Call Me, within the context of Tyler’s discography, marks his refreshing return to rap after years of venturing away from the genre. Tyler’s strong role as a visionary is apparent in all of his albums, even when his skills as a musician and lyricist were not as strong. This time around I was thoroughly impressed by his increased effectiveness as an artist and particularly by his lyricism and vocal delivery. As Tyler shares stories of travel, change, and love triangles, with each track he wanders further into a world without boundaries that denote who you can be, how you can live, and who you can love.
Vivid as ever, Tyler’s soundscape features a balance of accessibility and stylistic quirks, establishing a sonic allure suited for casual listeners and Golf-wearing stans alike. His prominent incorporation of woodwind and brass instruments contrasts with the predominantly digital Gangsta Grillz sound, and tastefully captures Tyler’s cinematic style of album creation. Furthermore, synth textures and arpeggios on “CORSO” and “SWEET” harken back to IGOR while the drums on “WILSHIRE” evoke scenes from Wolf, carrying a sense of familiarity into the album. Jazz chords strung throughout the project shape lush, colorful contours behind each verse. Part of what keeps the mixtape format engaging is Tyler’s ability to consistently shift the instrumental color palette with which he illustrated the album.
I especially enjoyed Tyler’s sample selection. After looking them up, I realized that much of my fascination with his instrumentals comes from his use of sampling. I believe this project exhibits Tyler’s best uses of sampling yet. Here were a few of my favorites:
- “2 Cups of Blood” by Gravediggaz on “LUMBERJACK”
- “Slow Hot Wind” by Penny Goodwin on “HOT WIND BLOWS”
- “I’m Gonna Love You Just a Little More Babe” by Jimmy Smith on “MANIFESTO”
Beyond the album’s stellar production, Tyler’s diversity in musical styles exhibits his versatility, but takes away from the project’s sonic cohesiveness. Tyler’s incorporation of pop elements, for example, heightens the accessibility of the project while also feeding the playful, explorative character of the album. He particularly shines on the hook of “WUSYANAME,” which has been on replay in my mind. Tyler again expands his style on “I THOUGHT YOU WANTED TO DANCE,” playing with the main theme of “Baby, My Love” by The In Crowd & Jah Stitch to create a danceable reggae groove. As the album enters its second half, the styles become more varied, the songs get longer, and so do the interludes. Call Me doesn’t top the cohesiveness and complexity of what Tyler achieved on IGOR, but it doesn’t try to. Tyler’s utilization of the mixtape’s flexibility of form enables him to frame the album’s emotional effect in a looser fashion than his two previous albums.
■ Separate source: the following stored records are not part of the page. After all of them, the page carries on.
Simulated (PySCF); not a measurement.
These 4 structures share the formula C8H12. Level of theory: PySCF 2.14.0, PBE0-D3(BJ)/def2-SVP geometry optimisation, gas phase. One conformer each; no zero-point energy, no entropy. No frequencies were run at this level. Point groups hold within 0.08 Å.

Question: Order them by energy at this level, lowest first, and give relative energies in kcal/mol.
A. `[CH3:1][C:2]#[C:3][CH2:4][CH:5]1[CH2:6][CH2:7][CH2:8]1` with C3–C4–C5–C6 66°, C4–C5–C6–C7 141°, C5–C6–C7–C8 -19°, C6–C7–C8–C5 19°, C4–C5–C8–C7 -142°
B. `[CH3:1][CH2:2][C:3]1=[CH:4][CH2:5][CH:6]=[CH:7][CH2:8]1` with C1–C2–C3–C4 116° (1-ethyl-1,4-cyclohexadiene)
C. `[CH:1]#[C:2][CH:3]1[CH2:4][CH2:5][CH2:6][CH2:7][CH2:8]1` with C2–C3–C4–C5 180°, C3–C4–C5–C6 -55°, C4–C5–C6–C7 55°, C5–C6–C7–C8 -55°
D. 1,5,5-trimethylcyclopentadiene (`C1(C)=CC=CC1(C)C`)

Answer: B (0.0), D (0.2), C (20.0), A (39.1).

Another convention of mixtape culture is the commonality of features. There are twelve listed vocal features on the album with distinct verses. Most were masterfully incorporated thanks to Tyler’s skill as a producer, but a few performances were underwhelming. Tyler placed 42 Dugg’s verse on “LEMONHEAD” at a satisfying moment, but the track as a whole (and especially the lyrics) did not add depth to the album. Teezo Touchdown’s feature was also below average, but I enjoyed “RUNITUP” and his contributions nonetheless. It’s a bit strange to criticize these verses because they were still great, but within a project of this caliber the bar is naturally high.
Tyler’s heavy inclusion of burgeoning artists such as Daisy, Fana Hues, Brent Faiyaz, Teezo Touchdown, 42 Dugg, and Jay Versace was nice to see. Tyler gained traction in his early years with help from popular artists who featured him, and his reciprocal generosity demonstrates his maturity. I believe I speak for most hip-hop fans when I say that NBA YoungBoy’s verse in “WUSYANAME” was not only surprisingly beautiful, but also one of the best guest appearances on the album. I was also surprised to hear Daisy sing on “RISE!” as I am a huge fan of hers. For me it was truly a dream collaboration.
Tyler’s own vocal appearances showcase his refined skills as a rapper and lyricist, which are perhaps most crucial to the album’s overall effectiveness. Since his release of IGOR, Tyler’s intermittent features on Freddie Gibbs’ “Something to Rap About” and Brent Faiyaz’s “Gravity” hinted that his rapping abilities were improving. However, it wasn’t until the release of Call Me that Tyler was able to reestablish his presence as a rapper on home turf. His immersive storytelling, unique flows, and prevalent use of internal rhymes proved to be vital to the album’s emotional and sonic value. I had expected stellar production, but the work he put into his vocal delivery behind the scenes demanded my respect.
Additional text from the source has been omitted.